Seeing the events in the U.S. and during the past week, the words of the Irish poet W. B. Yeats come again to mind:
   Things fall apart; the centre cannot hold;
   Mere anarchy is loosed upon the world,
   The blood-dimmed tide is loosed, and everywhere
   The ceremony of innocence is drowned;
   The best lack all conviction, while the worst
   Are full of passionate intensity.

Those words were written in 1919, in the aftermath of the First World War, but they express a human truth that applies to all times. Is it not always the case that things fall apart? Does not every system inevitably deteriorate from order to disorder? Yet, Yeats is wrong when he says that ‘the centre cannot hold.’ Amid the chaos of anarchy it is precisely the centre that does hold. Stat crux dum volvitur orbis — ‘the Cross stands firm while the world turns.’
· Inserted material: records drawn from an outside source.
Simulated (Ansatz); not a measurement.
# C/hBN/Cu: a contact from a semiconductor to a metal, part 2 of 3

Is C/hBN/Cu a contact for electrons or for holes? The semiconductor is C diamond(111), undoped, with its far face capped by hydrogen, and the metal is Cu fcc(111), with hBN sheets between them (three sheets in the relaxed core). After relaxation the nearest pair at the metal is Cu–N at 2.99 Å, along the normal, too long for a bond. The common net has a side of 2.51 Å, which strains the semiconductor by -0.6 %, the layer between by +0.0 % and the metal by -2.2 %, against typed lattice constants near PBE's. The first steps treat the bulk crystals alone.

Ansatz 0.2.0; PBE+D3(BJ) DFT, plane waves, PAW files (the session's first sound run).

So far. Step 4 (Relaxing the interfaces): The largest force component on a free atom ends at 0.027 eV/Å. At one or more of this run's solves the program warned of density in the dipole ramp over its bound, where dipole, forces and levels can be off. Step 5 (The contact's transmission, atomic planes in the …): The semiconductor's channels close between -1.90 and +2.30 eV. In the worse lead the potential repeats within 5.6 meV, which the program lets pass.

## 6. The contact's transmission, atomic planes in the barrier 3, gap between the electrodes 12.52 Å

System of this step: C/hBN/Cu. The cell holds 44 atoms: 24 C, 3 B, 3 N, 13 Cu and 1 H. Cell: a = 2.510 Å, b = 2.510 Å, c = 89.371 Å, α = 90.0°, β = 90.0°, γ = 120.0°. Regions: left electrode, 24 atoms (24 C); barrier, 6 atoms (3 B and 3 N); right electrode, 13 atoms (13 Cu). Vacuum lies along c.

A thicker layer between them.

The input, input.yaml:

Consider all the turmoil of the past twenty centuries, including the rise and fall of world empires. Throughout all that time, Christ is the centre that has continued to hold. In every age we may experience tribulation and distress; that is the nature of the world. We know that this present crisis will pass. We also know that there will be new crises to come, both outside and inside the Church. But the Cross stands firm. As St. Augustine has said, “The Church will totter if its foundation shakes; but how can Christ be moved? Christ remaining immovable, the Church shall never be shaken.”